An African-American homeowner says he endured the "most humiliating experience of my life" when white police officers answered...
An African-American homeowner says he endured the "most humiliating experience of my life" when white police officers answered a false burglar alarm at his North Carolina home and ended up placing him in handcuffs at gunpoint and walking him to a police car in just his underwear as his neighbors watched.
"I was counting the seconds because I thought he was going to kill me," Kazeem Oyeneyin, 31, told ABC News on Saturday of the confrontation with police at his home in Raleigh. "He was shaking the gun. All he has to do is slip and hit that trigger and I'm dead."
Raleigh police official said the incident is under investigation.
"The Department is looking into this incident and reviewing our officers' actions," Raleigh police said in a statement to ABC station WTVD in Durham, North Carolina. "We have attempted to contact the homeowner several times over the past few days to discuss this incident with him."
Oyeneyin said the episode occurred on Aug. 17, when a friend who was staying at his home left and triggered his home security system.
He said he was asleep and didn't hear the alarm as soon as it went off, but his cellphone, which is linked to his security system, sounded and woke him up.
"I go downstairs. I disengage the alarm. I go back upstairs, I laid down. Twenty minutes later, I just hear these loud noises," Oyeneyin told ABC News. "So, I come down my steps, I grab my gun because I don't know who's in the house."

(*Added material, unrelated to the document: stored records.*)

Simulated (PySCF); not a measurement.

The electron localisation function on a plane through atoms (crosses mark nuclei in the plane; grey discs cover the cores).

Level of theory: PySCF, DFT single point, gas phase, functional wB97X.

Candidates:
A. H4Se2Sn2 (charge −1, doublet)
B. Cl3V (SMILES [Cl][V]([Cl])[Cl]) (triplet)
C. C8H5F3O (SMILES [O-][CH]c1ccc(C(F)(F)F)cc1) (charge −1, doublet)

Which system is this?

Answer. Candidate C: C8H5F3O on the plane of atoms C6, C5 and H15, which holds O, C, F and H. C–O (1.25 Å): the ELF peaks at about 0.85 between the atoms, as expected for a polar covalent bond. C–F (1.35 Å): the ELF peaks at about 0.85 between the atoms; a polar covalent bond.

Oyeneyin said the incident happened at 12:21 p.m. and that he was sleeping because he works nights as a party and hip-hop concert promoter under the nickname "Tim Boss."
Security video in his home, which he shared with ABC News, shows an officer holding a gun in his hand and pushing open the unlocked front door and yelling, "Police. If you're inside, make yourself known. Come on out with your hands up."
Oyeneyin is heard in the video responding that he had a gun, prompting the officer to order him to drop the weapon and step outside the front door. But the homeowner paused in his foyer and began videoing with his cellphone while asking the officer, "What for?"
"Just turn around and put your hands behind your back and get down on your knees," the officer tells Oyeneyin, according to the security video.
When Oyeneyin again asked why and tried to explain he was in his own home, the officer still pointing a gun at him repeated that Oyeneyin get on his knees and to "turn around and face away from me," according to the video.
Oyeneyin eventually complied with the orders and the officer handcuffed him, the video shows. The homeowner asked to see the officer's supervisor as a police car siren is heard in the background.